The well

Our world is dominated by rationality and superficiality, resulting in loneliness and meaninglessness, but by restoring the relationship with one’s deeper personality one may draw from the wellsprings of Life.

All over the world, wells have been dug by hand since the ninth millennium BCE (1). Human settlements have always been dependent for survival on a well with a fresh clear spring, so that social structures developed around it.

The well resembles a tree, for water can be drawn up to serve life and growth similar to how a tree draws up water through its roots and fibers. It conveys the idea of a dispensing of nourishment, available to all. Life is inexhaustible. It grows neither less nor more; it exists for one and all. Generations come and go, and all may enjoy life in its inexhaustible abundance. (2)

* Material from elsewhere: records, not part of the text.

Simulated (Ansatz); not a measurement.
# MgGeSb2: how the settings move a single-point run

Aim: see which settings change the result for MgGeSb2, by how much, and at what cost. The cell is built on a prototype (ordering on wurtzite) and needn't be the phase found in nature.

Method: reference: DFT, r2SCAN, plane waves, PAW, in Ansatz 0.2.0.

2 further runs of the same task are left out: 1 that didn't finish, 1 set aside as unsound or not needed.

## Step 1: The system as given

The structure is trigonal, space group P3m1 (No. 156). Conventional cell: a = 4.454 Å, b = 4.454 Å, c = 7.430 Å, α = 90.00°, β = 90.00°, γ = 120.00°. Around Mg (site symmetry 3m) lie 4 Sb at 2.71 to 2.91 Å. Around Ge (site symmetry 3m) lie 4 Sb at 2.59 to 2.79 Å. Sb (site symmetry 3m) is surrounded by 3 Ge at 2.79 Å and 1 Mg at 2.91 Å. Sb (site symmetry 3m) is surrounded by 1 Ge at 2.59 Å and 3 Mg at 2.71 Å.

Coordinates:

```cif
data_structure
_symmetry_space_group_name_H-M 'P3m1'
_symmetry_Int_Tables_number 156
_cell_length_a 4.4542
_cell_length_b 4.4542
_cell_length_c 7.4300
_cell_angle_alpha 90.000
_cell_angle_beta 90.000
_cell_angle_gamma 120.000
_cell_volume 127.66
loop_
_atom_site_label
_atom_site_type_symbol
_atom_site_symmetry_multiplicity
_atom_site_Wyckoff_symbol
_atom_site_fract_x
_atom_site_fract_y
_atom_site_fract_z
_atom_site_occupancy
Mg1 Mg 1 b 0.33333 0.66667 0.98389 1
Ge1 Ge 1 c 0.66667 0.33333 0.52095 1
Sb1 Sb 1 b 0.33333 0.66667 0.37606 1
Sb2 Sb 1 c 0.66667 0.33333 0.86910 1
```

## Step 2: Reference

Wells have been associated with sacred ceremonial descent, ritually lived, for millennia. Like the holes in the ground, hand-dug by men and women over time, it resembles the development of consciousness over time. Archetypal patterns of descent, linking above and below, ego and Self, became more fully known by humanity and potentially available to anyone who would ‘go down all the way’ to the roots, who ‘does not neglect the work’ (2).

A well needs to be maintained, cleaned, lined. Through Jung’s psychology, the existence and mechanisms of this psychic structure was made conscious and accessible to any individual who felt called upon to undertake the journey so that the inner relationship with one’s roots may be restored and the individual replenished by the waters of Life to find connectedness in life and meaningful nourishment.